John Kerry and the UN are Right about Israeli Settlements

by Benjamin Studebaker

The UN Security Council has passed Resolution 2334 by a vote of 14 to zero, with the United States choosing to abstain rather than exercise its veto. The resolution condemns Israel’s construction of settlements within the occupied Palestinian territories. The language is uncharacteristically blunt:

the establishment by Israel of settlements in the Palestinian territory occupied since 1967, including East Jerusalem, has no legal validity and constitutes a flagrant violation under international law and a major obstacle to the achievement of the two-State solution and a just, lasting and comprehensive peace

The 14 member states who voted in favor of the resolution include the remaining permanent members (Britain, France, Russia, and China) and all of the current non-permanent members (Angola, Egypt, Japan, Malaysia, New Zealand, Senegal, Spain, Ukraine, Uruguay, and Venezuela). Israeli Prime Minister Benjamin Netanyahu claims the resolution is “skewed against Israel” and Donald Trump agreed, tweeting:

But both Trump and Netanyahu are mistaken–not only is Resolution 2334 not skewed against Israel, it is in Israel’s interest to abide by the resolution and abandon its settlements. Here’s why.

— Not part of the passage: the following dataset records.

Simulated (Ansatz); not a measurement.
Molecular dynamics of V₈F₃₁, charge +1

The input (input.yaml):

The Israelis and Palestinians recognize themselves as distinct peoples with overlapping claims to the same territory. There are two broad ways to resolve that kind of dispute:

  1. The One State Solution: Eliminate the distinction between the two peoples, making them into one united people.
  2. The Two State Solution: Resolve the territorial dispute, allocating different land to each of the peoples so that they are not claiming the same land via a partition.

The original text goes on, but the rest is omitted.